Exploring the Edible Frog Back in the Saddle

by Bill Crawford Awhile back, I was munch- ing out at a lawyer-filled barbecue when I chomped into a batter-fried item that caught my taste buds by surprise. The bones were thin and long, kind of like a chicken wing stretched out. The meat was soft and delicate, a cross between catfish and pork. I poured myself a beer and helped myself to two more.
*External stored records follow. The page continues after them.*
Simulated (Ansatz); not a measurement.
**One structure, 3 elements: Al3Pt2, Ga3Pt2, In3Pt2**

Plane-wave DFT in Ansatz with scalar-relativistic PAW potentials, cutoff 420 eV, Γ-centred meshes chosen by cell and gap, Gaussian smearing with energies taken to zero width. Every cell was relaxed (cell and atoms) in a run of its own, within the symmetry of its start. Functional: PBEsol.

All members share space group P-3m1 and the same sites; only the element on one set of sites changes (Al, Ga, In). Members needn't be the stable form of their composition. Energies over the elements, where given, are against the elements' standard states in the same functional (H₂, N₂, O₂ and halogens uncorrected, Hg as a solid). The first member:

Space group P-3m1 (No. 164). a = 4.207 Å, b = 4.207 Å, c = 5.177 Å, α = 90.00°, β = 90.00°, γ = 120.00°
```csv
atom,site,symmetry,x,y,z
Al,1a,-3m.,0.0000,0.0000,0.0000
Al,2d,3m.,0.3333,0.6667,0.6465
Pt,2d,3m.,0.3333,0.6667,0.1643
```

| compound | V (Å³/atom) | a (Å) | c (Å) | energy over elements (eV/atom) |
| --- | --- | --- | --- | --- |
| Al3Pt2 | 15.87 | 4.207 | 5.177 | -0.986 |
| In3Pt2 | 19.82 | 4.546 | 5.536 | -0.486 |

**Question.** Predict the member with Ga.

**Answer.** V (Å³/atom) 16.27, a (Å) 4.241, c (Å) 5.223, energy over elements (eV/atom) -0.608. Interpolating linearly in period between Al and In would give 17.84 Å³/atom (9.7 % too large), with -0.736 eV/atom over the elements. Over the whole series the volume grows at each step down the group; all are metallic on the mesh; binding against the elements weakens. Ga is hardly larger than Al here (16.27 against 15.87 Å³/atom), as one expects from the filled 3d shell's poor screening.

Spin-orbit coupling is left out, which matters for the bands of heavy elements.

I poured myself another beer (for investigative purposes) and reflected on the nature of the critter I had just inhaled. Could it have been the famous and elusive Arizona Gulf javelina, whose long boney fingers are served with fried bread during the kachina dances in the land of the Hopi? Perhaps it was the nine-inch tall Oklahoma flamingo, from whose brightly colored fall plumage the Red River got its name. No, no, no. It had to be the Houston chinchilla, who thrives on the reedy banks of Buffalo Bayou and in the air conditioning ducts of the Galleria.

After another beer (for digestive purposes) I decided to put an end to my speculation. "What is this stuff?" I asked the gal serving up the delicate morsels. "Frog legs," she answered.

Frog legs. Images of voodoo, spanish moss, pirogues, alligators, bad horror films, and Doug Kershaw immediately appeared before my eyes. "Oh, they must be from Louisiana, right?" I asked. To my surprise the girl responded, "No. These frog legs are from Bangladesh."

Bangladesh. It only makes sense. The country is one big swamp, a vast delta formed by the Ganges and the Brahmaputra Rivers, two of the biggest rivers in Asia. Judging from the humongous size of the frog legs, which must have weighed an eighth of a pound apiece, the monsoon floods and typhoons that are so bad for the people of Bangladesh must be great for the frogs.

After my amphibious enlightenment, I spent many pleasant hours reflecting on the Texas-Bangladesh connection. Huge frog ranches, spread out along the banks of the Ganges. Frog hands sitting around a swampy campfire, eating rice and singing "Get Along Little Froggies", "Frog River Valley," and "Froggy Went a-Courtin." Little tiny lariats for round-up time, and little tiny branding irons with Bengali letters. A frog rodeo, complete with frog dogging, bareback frog riding, and the ever-popular frog scramble.

A few days ago, I tried to get in contact with some of the frog wranglers in Bangladesh. I called Mr. Rahman, the Commercial Officer at the Bangladesh Embassy in Washington. "No, no. You are mistaken. Bangladesh does not export frog legs. They are a banned item."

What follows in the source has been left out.